Rafsanjani clearly wants to clip some wings in Tehran and Qom, but he does not want to weaken the regime too much. Rafsanjani wants to ‘strengthen’ the system by accommodating Iranian youth whom he sees as restless and could get out of control again in the future if local pressures, socioeconomic and political, are not eased.

The Friday prayer session was attended by candidates Mausavi and Karrubi, as well as former reformist president Mohammed Khatami.

There is no doubt that all leaders in Iran have been brought down to earth a couple of notches. Ahmadinejad is largely wounded and will probably remain muted while concentrating on economic issues. Khamenai has lost much stature for siding with the incumbent president, and it will be impossible for any leader who follows him to regain the past high status of the ‘Leader’. As I said in an earlier posting: the genie is out of the bottle.

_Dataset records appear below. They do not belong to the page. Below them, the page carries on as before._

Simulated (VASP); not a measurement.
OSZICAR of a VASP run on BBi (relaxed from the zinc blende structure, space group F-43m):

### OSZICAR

It will be interesting to see how this will affect the ‘Arab street’ and how it deals with the various autocratic leaders in the Middle East: so far they have had two strong indications in recent years that leaders are in fact not gods. One was the trial and execution of Saddam, and other is the turmoil in Iran that has brought the clergy a couple of notches down.
The next story below is quite relevant.

Striking Egyptian workers: we will not challenge Mubarak, we are only fighting for our wages....One fifth of Egypt’s 77 million people live on US $1 per day.....Their demands revolve around low wages and high prices for food, especially bread….While it was not expected that striking workers at al-Mahalla will escalate toward challenging the regime, analysts say that the strike will drive away foreign investors…” The trick is to keep them hungry just to the right degree.

As someone told me some years ago about another people “once their stomachs are full…” He meant that “they will demand other natural things like democracy and freedom…”
The trick is to just keep them filled enough to want some more of the same, but not filled enough to wonder about other things. The trick for a stagnant regime is to strike a delicate balance between hunger and anger.